U.S. stocks Tuesday morning shed gains made in the first trading session of the week amid high volatility as worried sellers outmatched bargain-hunting buyers. Monday’s rally was wiped out as skittish investors saw mining and automotive stocks plunge in Europe days after the U.S. Fed fueled global uncertainties by not raising interest rates.

“As we see it, the disturbing decision by the Fed not to raise rates last week suggests that the Fed has now created a new ‘bubble of uncertainties’ likely to lead to a breakdown of confidence,” Peter Cardillo, chief market economist at Rockwell Global Capital, said in a research note.

The Dow Jones Industrial Average (INDEXDJX:.DJI) lost 171.57 points, or 1.04 percent, to 16,338 in Tuesday morning trading. The Standard & Poor's 500 index (INDEXSP:.INX) fell 21.36 points, or 1.02 percent, to 1,947. The Nasdaq composite (INDEXNASDAQ:.IXIC) declined 60.25 points, or 1.25 percent, to 4,769.  All 10 major U.S. sectors were in the red, led by drops in raw materials and industrials.

European equities were hammered Tuesday by steep losses in mining and automotive stocks. France's CAC 40 led the decline with a 3.49 percent drop, while the German DAX and British FTSE were down 3.33 percent and 2.52 percent, respectively, in afternoon trading.

Glencore PLC (LON:GLEN), the world’s largest listed commodities company, fell nearly 13 percent to 103.65 pence in London, while fellow mining giants Anglo American plc and ArcelorMittal were also pulled down on fears that China’s demand for raw materials will continue to fall.

“Measuring the underlying pace of industrial activity is crucial to understanding the outlook for the world’s second-biggest economy,” Dan Smith, metals analyst for Oxford Economics said in a research note. “Unfortunately hard reliable data is difficult to collect, adding to the challenges of understanding this key country.”

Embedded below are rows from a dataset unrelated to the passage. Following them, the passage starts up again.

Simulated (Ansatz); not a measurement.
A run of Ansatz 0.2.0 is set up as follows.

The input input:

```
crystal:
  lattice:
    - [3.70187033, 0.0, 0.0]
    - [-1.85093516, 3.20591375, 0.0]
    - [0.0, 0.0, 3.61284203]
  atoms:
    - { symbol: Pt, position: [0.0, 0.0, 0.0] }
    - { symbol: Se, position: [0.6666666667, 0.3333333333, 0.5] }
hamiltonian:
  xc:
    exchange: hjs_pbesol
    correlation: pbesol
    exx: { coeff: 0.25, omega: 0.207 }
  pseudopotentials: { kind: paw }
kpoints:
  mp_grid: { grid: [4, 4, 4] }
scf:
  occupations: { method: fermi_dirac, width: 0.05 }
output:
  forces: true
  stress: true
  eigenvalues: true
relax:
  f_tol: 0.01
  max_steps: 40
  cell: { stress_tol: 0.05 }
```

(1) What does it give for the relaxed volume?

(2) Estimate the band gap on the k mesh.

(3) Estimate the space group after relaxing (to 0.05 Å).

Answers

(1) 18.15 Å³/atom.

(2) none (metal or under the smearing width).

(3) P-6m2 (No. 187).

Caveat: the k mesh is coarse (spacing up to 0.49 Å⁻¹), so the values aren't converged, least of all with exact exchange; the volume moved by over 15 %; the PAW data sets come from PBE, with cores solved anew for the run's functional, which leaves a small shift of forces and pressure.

European automakers also helped drag regional markets down over concern that Volkswagen Group’s emissions-cheating controversy could prompt a larger European investigation into diesel cars made by other German automakers. Bayerische Motoren Werke AG (FRA:BMW) shares plunged nearly 5 percent in Tuesday trading, while Mercedes Benz-maker Daimler AG (FRA:DAI) dropped more than 5 percent. More than a third of cars made by both companies use diesel engines.

Meanwhile, Hong Kong’s Hang Seng closed up a slight 0.18 percent, while the Shanghai Composite Index ended Tuesday with a 0.92 percent gain. Japan’s Nikkei 225 dropped 1.96 percent.